Applicants to Michigan’s new Independent Redistricting Commission will have the chance to be a part of Michigan history – and redraw the state’s political district lines.
The application process is now open. You can start the application process here.
Michigan voters created the new commission last year by passing Proposal Two, the anti-gerrymandering ballot question that sought to end the practice of partisan state legislatures drawing Michigan’s political maps.
Michigan Secretary of State Jocelyn Benson is overseeing the process, and says it’s important not just to have a large number of people applying, but that the applications are representative of the state’s population.
“Really, my goal is not just quantity but also representation throughout the state,” said Benson, ”making sure than citizens from every corner of the state from the Upper Peninsula to Hillsdale to Grand Rapids to Detroit feel that they want to apply and be a part of this.”
Click on the player above to hear MichMash break down the selection process.
Who can apply and serve?
There are a few restrictions when it comes to who can serve on the new redistricting commission.
You must be an eligible and registered voter, which means you must also be at least 18 years old to serve.
In the last six years, you cannot have been:
- A declared candidate for partisan office on the local, state.

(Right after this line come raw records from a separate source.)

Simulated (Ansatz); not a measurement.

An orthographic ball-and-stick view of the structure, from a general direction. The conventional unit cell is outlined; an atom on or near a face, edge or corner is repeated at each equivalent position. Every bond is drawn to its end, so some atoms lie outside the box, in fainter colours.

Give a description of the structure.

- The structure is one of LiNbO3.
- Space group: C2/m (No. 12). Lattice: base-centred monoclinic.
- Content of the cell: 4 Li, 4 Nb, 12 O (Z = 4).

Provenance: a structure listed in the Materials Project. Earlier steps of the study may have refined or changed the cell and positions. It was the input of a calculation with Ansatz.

- An elected official to partisan federal, state, or local office.
- An officer or member of the governing body of a national, state, or local political party.
- A paid consultant or employee of a federal, state, or local elected official or political candidate, of a federal, state, or local political candidate’s campaign, or of a political action committee
- An employee of the legislature.
- Any person who is registered as a lobbyist agent with the Michigan bureau of elections, or any employee of such person.
- An unclassified state employee who is exempt from classification in state civil service pursuant to article XI, section 5 of the Michigan Constitution, except for employees of courts of record, employees of the state institutions of higher education, and persons in the armed forces of the state.
You can also not be a parent, stepparent, child, stepchild, or spouse of any individual disqualified under those restrictions listed above.
Finally, you cannot be otherwise disqualified for appointed or elected office by the state constitution.
If you’re not disqualified under any of those categories, you’re in good shape to apply.
What you don’t need to apply is any specific background, education, or experience. Other than those disqualifying factors above, the state is really looking for anyone and everyone to apply. Your résumé is not important if you’re a registered voter without those kinds of political ties.
How will the commissioners be selected?
The state will accept applications until June 1, 2020. At that point, an independent accounting firm will randomly select 200 people from the pool of applications. The firm will also post their methodology for randomly selecting those people online for the sake of transparency.
Of those 200, up to 20 can be struck from the process by the state Legislature’s majority and minority leaders. Each party’s leaders in the state House and Senate can get rid of up to five people from the process.
Of that group, 13 people will be randomly selected to serve on the commission, which will be made up of four Republicans, four Democrats, and five independents.
What else do you need to know before applying?
You will need to have your application notarized. The Michigan Secretary of State’s office says it has notary publics available at all branch offices across the state notarizing applications for free.
If you end up serving on the commission, you get compensated for your work. Commissioners will be paid $40,000.
Even if you don’t seek out an application to serve on the commission, there’s a chance you might get an application sent to your mailbox. Benson says she’ll be sending out “quite a few” applications randomly across the state.